Any drunken fool can see that — in the face of ethanol blend wall problems — if you simply gave away 2 billion gallons of E85 ethanol, the damage would be less than $6 billion. That’s giving the fuel away, for Pete’s sake – what could be worse? 

Tell you what. Let’s look today at the kong-term options for compliance. Are there reasons to regard the RFS as broken and unrepairable?

Reasons raised as concerns

Upstream: concerns over feedstocks (too many of one, not enough of the other).

Midstream: skepticism over the rollout of cellulosic biofuels technology in sufficient volume to meet RFS timelines.

Downstream: a concern about ethanol blending limits, pump infrastructure, and management of RIN obligations (those barcode Renewable Identification Numbers lately subject to price volatility, RIN fraud, and so on).

A scenario for meeting RFS targets

OK, let’s look at a scenario — and see if there is a feasible path to meeting the 2022 RFS targets (36 billion gallons of ethanol-equivalent fuels blended into the fuel supply).

1. Starting point – 14.72 million gallons of ethanol capacity and roughly 1.5 billion gallons in currently available biodiesel production capacity (currently in use – estimates on total US biodiesel capacity run as high as 2.7 billion gallons).

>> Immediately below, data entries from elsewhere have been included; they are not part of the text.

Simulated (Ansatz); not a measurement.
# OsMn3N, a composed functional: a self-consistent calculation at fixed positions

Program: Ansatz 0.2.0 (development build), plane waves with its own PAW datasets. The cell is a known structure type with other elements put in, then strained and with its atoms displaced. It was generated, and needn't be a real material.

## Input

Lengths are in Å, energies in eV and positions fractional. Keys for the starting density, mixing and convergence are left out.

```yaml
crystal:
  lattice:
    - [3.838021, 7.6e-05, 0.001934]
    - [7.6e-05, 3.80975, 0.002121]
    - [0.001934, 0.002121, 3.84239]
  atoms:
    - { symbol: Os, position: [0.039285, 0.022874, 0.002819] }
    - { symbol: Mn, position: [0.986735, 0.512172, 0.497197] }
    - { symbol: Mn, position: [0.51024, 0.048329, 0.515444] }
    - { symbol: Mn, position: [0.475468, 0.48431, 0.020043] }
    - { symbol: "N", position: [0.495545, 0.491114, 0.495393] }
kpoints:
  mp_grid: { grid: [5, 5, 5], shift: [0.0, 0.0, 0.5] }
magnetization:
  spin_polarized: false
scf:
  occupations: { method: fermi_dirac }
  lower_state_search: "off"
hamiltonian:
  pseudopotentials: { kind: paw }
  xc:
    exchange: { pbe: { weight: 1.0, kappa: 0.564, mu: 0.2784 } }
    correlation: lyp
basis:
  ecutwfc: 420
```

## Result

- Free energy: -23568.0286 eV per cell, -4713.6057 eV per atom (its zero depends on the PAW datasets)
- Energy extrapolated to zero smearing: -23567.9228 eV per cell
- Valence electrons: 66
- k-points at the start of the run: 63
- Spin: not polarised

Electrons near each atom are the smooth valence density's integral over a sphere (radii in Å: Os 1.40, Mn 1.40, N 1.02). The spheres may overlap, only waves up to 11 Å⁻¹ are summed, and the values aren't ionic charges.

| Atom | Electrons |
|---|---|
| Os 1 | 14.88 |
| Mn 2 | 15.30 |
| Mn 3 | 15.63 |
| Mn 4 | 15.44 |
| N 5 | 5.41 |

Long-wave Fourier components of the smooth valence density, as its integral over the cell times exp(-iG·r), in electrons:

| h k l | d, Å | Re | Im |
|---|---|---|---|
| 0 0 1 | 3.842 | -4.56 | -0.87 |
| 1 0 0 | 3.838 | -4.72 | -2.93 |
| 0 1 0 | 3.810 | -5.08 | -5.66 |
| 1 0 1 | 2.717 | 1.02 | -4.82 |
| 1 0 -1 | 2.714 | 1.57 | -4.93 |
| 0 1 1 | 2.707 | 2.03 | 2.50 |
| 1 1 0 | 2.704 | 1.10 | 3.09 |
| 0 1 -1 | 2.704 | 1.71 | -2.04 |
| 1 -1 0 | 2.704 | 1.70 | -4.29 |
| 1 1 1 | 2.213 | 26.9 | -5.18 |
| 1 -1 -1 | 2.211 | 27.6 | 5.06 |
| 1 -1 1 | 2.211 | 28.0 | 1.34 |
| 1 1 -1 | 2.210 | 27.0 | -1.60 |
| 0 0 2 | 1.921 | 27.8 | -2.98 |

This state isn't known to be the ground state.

Since biodiesel has a higher energy value than ethanol, each biodiesel gallon counts for 1.5 gallons towards that RFS 36 billion gallon target. Where are we so far? 16.97 billion gallons.

2. Cellulosic bolt-ons. It’s widely agreed that current ethanol capacity can be boosted 25% by adding cellulosic production capacity – and that this represents a safe amount of “lift” of residue from the field (e.g. retaining enough for soil health). Adding 3.68 billion gallons of capacity.

3. Algae bolt-ons. It is widely agreed that there is enough CO2 and process heat available from ethanol fermentation to boost fuels production by 15%, through adding algae production. There are paths such as BioProcess Algae in active testing (at Green Plains Renewable Energy) — and we also point to Algenol’s technology for producing ethanol from CO2, water and sunlight.

In fact, there’s enough CO2 available to boost production by as much as 30%, but we may not find optimal light conditions throughout the year, constraining production. Adding 2.76 billion gallons of capacity.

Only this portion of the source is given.